FOR IMMEDIATE RELEASE
June 5, 2019
Contact: Peter Robins-Brown
PRESS RELEASE: Governor Signs House Bill 397! Defendants Who Can’t Afford to Pay Criminal Fines and Fees Will No Longer Have Their Driver’s Licenses Suspended
The Power Coalition for Equity and Justice, working in partnership with LA State Rep. John Bagneris, has helped remove a barrier keeping thousands of Louisianans trapped in cycles of criminalization and poverty
New Orleans, LA, June 5, 2019 – By signing House Bill 397 into law on Tuesday, June 4, Governor John Bel Edwards put Louisiana in line with a nationwide movement to eliminate the use of driver’s license suspensions as a tool to compel indigent defendants to pay criminal fines and fines.

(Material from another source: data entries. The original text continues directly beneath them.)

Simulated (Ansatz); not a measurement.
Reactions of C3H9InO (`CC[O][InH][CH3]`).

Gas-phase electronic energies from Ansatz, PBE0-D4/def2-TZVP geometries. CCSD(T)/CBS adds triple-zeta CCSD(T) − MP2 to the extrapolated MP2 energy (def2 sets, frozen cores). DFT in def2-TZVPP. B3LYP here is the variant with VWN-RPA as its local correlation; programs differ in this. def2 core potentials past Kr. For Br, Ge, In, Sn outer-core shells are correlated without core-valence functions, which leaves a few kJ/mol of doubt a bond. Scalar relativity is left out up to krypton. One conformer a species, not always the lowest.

Starting August 1, people who can’t afford to pay debts incurred through criminal fines and fees will still be free to find a job, and travel to and from work, without fear of further criminalization and penalties. The bill garnered strong bipartisan support, with the Senate voting 20-11 in favor, and the House passing it by a margin of 87-12.
Sponsored by Rep. John Bagneris, House Bill 397 is another major reform to Louisiana’s criminal justice system. Lisa Woodruff White, a member of the Executive Committee of the Louisiana District Judges Association, was vocal in stressing the importance of passing this measure. Maxine Cormier, a long-time Louisiana legislative expert and consultant to the Power Coalition for Equity and Justice (PCEJ), was also instrumental in ushering 397 through the legislature.
“This common sense measure restores people’s right to earn a living without having to constantly look over their shoulder,” said Cormier. “It’s an important step in the right direction.”
As a 501(c)(3) nonprofit, statewide civic engagement table, PCEJ is deeply involved in several policy areas, including criminal justice reform. The organization brought the driver’s license suspension issue to Rep. Bagneris’ attention, who immediately understood its importance and became a strong champion for the reform.
“The fines and fees structure in Louisiana, which we use to fund our court systems, primarily on the backs of those who can least afford it, needs a lot of reform,” according to Ashley Shelton, Executive Director of PCEJ. “This will help us work toward fixing that systemic problem.”
The Power Coalition for Equity and Justice is a nonprofit, statewide civic engagement table. We are committed to increasing opportunities for communities by lifting up a vision of equity, voice, and power–and a path for getting there.